Stefan Monnier <address@hidden> writes:

>> And that's not just for Emacs core -- there is a massive quantity of
>> Elisp in the ecosystem at large which was not written for lexical
>> binding, and still works absolutely fine in current versions of Emacs.
>> Such libraries might well no longer have a maintainer (but at present
>> not be in any need of one).
>
> Yup.  The path to getting rid of lexical-binding=nil will be long.

Longer still if it is not started.

> Also, in my experience, the older the package the more likely it is to
> rely in tricky ways on dynamic scoping (by which I mean that some uses
> won't be caught by the compiler warnings).

Put code in so that if copyright year < 2018 then use dynamic by
default, otherwise use lexical?

(This is not a serious suggestion, just in case there is any doubt).
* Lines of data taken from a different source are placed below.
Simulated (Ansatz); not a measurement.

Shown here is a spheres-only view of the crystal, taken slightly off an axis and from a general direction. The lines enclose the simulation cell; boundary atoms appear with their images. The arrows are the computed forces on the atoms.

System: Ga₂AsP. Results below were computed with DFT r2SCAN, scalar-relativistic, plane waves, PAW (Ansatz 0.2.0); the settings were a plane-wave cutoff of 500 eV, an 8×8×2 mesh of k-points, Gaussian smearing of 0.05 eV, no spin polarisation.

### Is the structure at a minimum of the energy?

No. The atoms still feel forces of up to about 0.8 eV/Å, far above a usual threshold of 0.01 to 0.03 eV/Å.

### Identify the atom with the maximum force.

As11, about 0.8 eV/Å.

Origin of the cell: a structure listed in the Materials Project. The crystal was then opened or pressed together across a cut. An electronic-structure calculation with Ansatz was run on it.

> This needs to be done step by step and there will be many steps.
> I proposed some steps a year ago, BTW.  See bug#30078.
>
>> The risk seems rather high to me.  I'm not sure the reward would be
>> worth it?  (When the reward would seem to be nothing more than library
>> authors being able to omit -*- lexical-binding: t; -*- which, even if
>> it looks untidy, isn't exactly an onerous requirement).
>
> For me the issue is that those two settings define two slightly
> different languages, and that increases complexity for newcomers (and
> for old hats as well: I still regularly find myself writing code that
> assumes lexical-binding is non-nil and using it in a context where that
> assumption is not valid).

I think it also limits the uptake of lexical-binding and the ability to
depend on it, because it requires some additional work.

It will break things, no doubt about it. I suspect it will break things
whenever it happens, though, so this isn't a reason for not doing it.